On Tuesday, the heads of the FBI, CIA, and the director of national intelligence got up in front of Congress and pissed all over Donald Trump’s parade.
Under questioning, they laid out that Russia and China were the main threats to US national security, and that as of now Iran was keeping up its end of the bargain as to nuclear proliferation, a bargain which Trump crumpled up and threw away.
Trump, of course, went off the rails, insulting these professionals and again averring that only he was right.
In John Le Carre’s Tinker, Tailor, Soldier, Spy, spy-catcher George Smiley is pulled out of retirement to ferret out a double agent at the heart of British intelligence. The Soviet spymaster running this mole is known in the book only as “Karla”.
In the book, both Karla and the mole are experts at deceit. In our own real-life version, Karla is a failed KGB officer who nevertheless has been able to assume leadership over an entire nation, and the mole is a failed game show host who, with Karla’s help and the apathy of too many of our citizens, was installed in the Oval Office. It would be farcical were the real-world consequences not so serious.
Last night, Minority Leader Chuck Schumer wrote and posted a letter to the heads of the FBI, CIA, and DNI Coats, to “intervene” with Trump and make clear to him that him undercutting his intelligence agencies threatens American power and influence. Of course, Trump cares nothing for that.
Trump is circling the drain, and his only concern is base survival. He has spent a lifetime lying to people that he’s the smartest guy in the room. Now that it’s caught up to him, he has no plan B. Conning and scamming are all that he knows. He thought that if he could con and scam the rubes who voted for him, that he could do so to anyone. He can’t comprehend that 65% of the country is against him. He can’t fathom that his skills were more bark than bite.
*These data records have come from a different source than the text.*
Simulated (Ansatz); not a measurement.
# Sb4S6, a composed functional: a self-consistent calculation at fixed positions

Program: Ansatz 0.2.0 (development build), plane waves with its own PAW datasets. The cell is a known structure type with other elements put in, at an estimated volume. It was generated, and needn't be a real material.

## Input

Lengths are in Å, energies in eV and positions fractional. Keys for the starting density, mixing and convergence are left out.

But the fact of the matter is that Vladimir Putin has a mole right at the apex of American power. And this week we learned from the Financial Times that he and Trump had a secret tête-à-tête at the G-20 in Argentina this past November, after Trump made a big show of canceling any meeting with Putin. One can only surmise that Putin summoned his minion in fury, apoplectic that he would dare cancel his debriefing. And the only other person in the room with Trump wasn’t a translator, wasn’t an official, but his wife, Melania. Which does nothing to dispel the jokes that she’s his case-agent.
Meanwhile, we have our own George Smiley, in the form of Special Counsel Robert Mueller. Much like Smiley, he’s anonymous, not revealing his plans save via indictments and court filings. He’s the only one who lives up to the grandeur of the book.
As Yeats wrote, some rough beast is slouching towards Bethlehem. Trump will fall. The question is how many of us he takes with him.